Editor’s Note:  Aeqai is pleased to announce to our readers that long-time critic and collector Jon Kamholtz has joined aeqai as a regular critic.  Kamholtz teaches in the English Deparment at The University of Cincinnati, and begins with our September issue by selecting a painting from the permanent collection of the  Cincinnati Art Museum for meditation and analysis.  Look for regular reviews by this senior stateseman amongst critics.–Daniel Brown

Giovanni Francesco Barbieri (Guercino)(Italian, b. 1591, d. 1666), Mars With Cupid, Cincinnati Art Museum, The Edwin and Virginia Irwin Memorial, Accession #: 197.96

A couple of decades ago, I was challenged by Richard Schade, a colleague in the German Studies Department at The University of Cincinnati, to team-teach a course in international literature of the seventeenth century, and to call it a course in “The Baroque.” It will tell you something about English Departments of that time to know that for an English Department, a course in seventeenth century literature was very likely to go under the title of “Seventeenth Century Literature.” To call such a course “The Baroque” required me to think not just of Milton in relationship to Cervantes, but to think of Moliere in terms of Monteverdi, and Donne in terms of Bernini.

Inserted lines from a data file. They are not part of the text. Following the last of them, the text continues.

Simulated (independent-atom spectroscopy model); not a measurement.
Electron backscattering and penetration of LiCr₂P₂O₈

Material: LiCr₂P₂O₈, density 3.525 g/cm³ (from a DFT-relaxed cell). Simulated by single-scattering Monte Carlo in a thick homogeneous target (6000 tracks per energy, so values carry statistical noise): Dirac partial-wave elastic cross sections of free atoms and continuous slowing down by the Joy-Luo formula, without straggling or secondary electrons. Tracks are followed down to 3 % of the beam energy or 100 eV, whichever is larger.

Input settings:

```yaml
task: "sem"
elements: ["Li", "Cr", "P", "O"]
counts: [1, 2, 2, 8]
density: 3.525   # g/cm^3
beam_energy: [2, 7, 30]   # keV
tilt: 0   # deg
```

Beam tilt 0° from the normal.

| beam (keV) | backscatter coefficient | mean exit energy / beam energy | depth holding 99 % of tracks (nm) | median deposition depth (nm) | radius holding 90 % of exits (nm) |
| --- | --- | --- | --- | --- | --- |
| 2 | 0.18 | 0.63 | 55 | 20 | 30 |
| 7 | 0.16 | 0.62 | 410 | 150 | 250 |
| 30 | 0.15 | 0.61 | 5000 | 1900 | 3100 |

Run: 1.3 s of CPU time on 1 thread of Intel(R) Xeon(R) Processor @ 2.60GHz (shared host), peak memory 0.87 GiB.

In retooling what I knew and thought about the seventeenth century, I learned a great deal by looking hard at the visual arts of the period, a gift of re-understanding that has stayed with me over the years. I found that in teaching the baroque or just continuing to try to understand it better, I had excellent support in the Cincinnati Art Museum’s collection, with its wonderful Van Dyck and Ter Borch, a great Ruisdael (that inspired a John Ashbery poem) and a mysterious Mattia Preti, along with a host of still lifes, some austere and some over the top. The painting I keep coming back to is Guercino’s “Mars with Cupid” (1649). In it, Mars, his attention presumably drawn to a Venus who would have been in a paired picture (now apparently lost) sits with his sword and shield at his feet while a battle rages behind him. Above him, a strikingly blond Cupid hovers, though like the proverbial bumblebee, the physics of his weight and wings would seem to argue against it. Cupid carries a heart in his hand—an iconic, two-lobed affair–and is about to plunge an arrow into it. Between the foreground and the background, a luxurious green and gold curtain is being pulled aside, possibly inadvertently, by Cupid’s foot. Perhaps in deference to that bolt of green cloth, the painting was apparently once thought to depict Achilles in his tent. But I would strongly argue that the cloth is to be read as a curtain and it is being drawn aside just as it is, say, in several of the greatest Vermeers, to suggest something about the nature of theatricality and voyeurism. It is being pulled aside as pointedly as the curtain behind the museum’s great Eleanora of Toledo remains closed, enclosing Bronzino’s subjects in the relatively shallow space they are willing to expose to the public. Mars is sitting on a stone tuffet, and at his feet, we can see the edge of a platform on which he’s been placed, the suggestion of a dark drop-off reminding us that in baroque painting, there is always more space somewhere.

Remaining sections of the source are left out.